The hacker’s next victim was Salem’s high school principal. The principal learned of the leak and warned his wife. He couldn’t remember everything in his browser cache, of course, but he figured his online life was relatively clean.

But in the data dump were eight photos of the principal’s 6-year-old girl on his phone, naked, in the bathtub. The people of Salem called him a pedophile. A child molester. When he takes the podium to insist he is neither, they boo him off the stage, ready to tear him apart.

Lily and her three best friends, Bex, Sarah and Em, watch the leaks as they roll out. Transsexual Bex celebrates the mayor’s death, given his conservative political leanings. But Lily insists it’s sad for both him and his family. “You can disagree with him and still feel empathy,” she says. When her parents call her principal a pervert, Lily disagrees. “Nudity is not inherently sexual,” she says, reminding her mom and dad that they have a picture of her, as a baby, on the mantel, not wearing a stitch of clothes.

But Lily speaks from a slight remove. After all, none of her data was leaked. None of her secrets were exposed.

Yet.

Things are about to grow a lot more crazy in Salem, thanks to the hacker’s unfettered access to seemingly everyone’s data. Thousands of people.

And as Assassination Nation tells us itself, “I will warn you that it gets pretty graphic.”

Positive Elements

Make no mistake: Assassination Nation is not what you would call a Plugged In sort of movie. But it does make a Plugged In sort of point in its cautionary, even mournful stance about the invasiveness of social media and technology. Also, some characters risk their lives for others.

Spiritual Elements

Many of the movie’s villains say they’re out to defend traditional morality. And while that morality isn’t explicitly tied to religion or faith here, it’s not a huge leap to read the film, in part, as a scathing excoriation of conservative Christian values (which are deemed both wildly judgmental and deeply hypocritical). And the fact the film chose to name the fictional town “Salem” is, naturally, suggestive of the infamous witch hunts associated with another town of the same name.

Lily derisively references the online phrase “#blessed” in a rant skewering the lies we tell ourselves and the emptiness that’s sometimes at work in online conversations. Someone wears a necklace with a cross.

Sexual Content

Lily gets hauled into the principal’s office to explain a pornographic image she drew of a fully nude woman—possibly herself—masturbating. She explains that the drawing was essentially a sad statement on the state of sexualized online discourse. She argues that the picture represents countless naked selfies the woman in the image took of herself to look “perfect” for her online oglers, and how the real scandal is billions of naked selfies floating around online. “Maybe it is explicit or extreme, but it sure as h— looks like life to me,” she tells the principal.

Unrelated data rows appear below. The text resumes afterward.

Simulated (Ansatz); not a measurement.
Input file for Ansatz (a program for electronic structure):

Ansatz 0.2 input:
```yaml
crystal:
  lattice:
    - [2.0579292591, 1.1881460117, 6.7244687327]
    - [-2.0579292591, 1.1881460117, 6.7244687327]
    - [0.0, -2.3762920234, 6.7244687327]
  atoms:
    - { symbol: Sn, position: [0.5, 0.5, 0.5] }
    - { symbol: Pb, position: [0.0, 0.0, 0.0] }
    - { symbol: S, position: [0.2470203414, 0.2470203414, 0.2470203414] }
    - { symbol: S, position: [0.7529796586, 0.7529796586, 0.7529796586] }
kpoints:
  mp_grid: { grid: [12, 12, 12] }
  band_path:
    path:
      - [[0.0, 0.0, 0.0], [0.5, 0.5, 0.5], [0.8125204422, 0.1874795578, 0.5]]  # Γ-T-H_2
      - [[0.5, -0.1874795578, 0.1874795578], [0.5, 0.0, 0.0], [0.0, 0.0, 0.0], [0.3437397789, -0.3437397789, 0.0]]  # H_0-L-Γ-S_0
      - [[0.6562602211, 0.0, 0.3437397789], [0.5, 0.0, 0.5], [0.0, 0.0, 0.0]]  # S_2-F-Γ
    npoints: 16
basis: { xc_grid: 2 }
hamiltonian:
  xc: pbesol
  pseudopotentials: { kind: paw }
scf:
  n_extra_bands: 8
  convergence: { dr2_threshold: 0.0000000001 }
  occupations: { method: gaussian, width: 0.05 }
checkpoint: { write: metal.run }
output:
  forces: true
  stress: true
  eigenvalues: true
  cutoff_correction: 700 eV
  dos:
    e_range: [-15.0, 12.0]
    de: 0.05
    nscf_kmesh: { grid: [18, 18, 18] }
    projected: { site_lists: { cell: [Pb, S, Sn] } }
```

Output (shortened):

Lily indeed has plenty of sensual images floating around online: We see dozens where she poses suggestively and erotically in her underwear. She sends them both to her high school-age boyfriend and a much-older “admirer” she calls “Daddy.” (We read lots of explicit text exchanges, as well as seeing the pictures she shares.)

Daddy turns out to be the married father of a girl she used to babysit. She tells a friend how the man used to drive her home, and one day he put her hand on her thigh—jump-starting their mostly online affair. Later, Daddy takes Lily into his daughter’s room (“Princess” is strung up in lights over her tiny bed) where he attempts to have sex with her.

Bex, Lily’s transsexual BFF, dresses in women’s clothing and talks frequently about LGBTQ issues. A high school boy takes Bex into a back room during a party, and the two make out before the boy and Bex apparently have a sexual encounter (we see some explicit movements, but no nudity) that the boy feels shame about as soon as the interlude is over. But their one-night-stand is revealed in the hacker’s data dump, spurring the boy’s friends to make scads of derogatory remarks about both him and Bex.

Lily and her friends often dress in provocative garb (including underwear and swimsuits) and talk frankly and frequently about various sexual experiences and body parts. We see various teen girls make out with various teen boys. Pictures of the mayor dressed up in women’s underwear (including thongs) proliferate online.

Lily takes provocative pictures of herself in a high school bathroom. When her pictures are leaked, a couple of guys follow her in a car. They call her a “whore” and “Salem’s own porn star,” and they proposition her for sex. (She’s called a “whore” elsewhere, too.)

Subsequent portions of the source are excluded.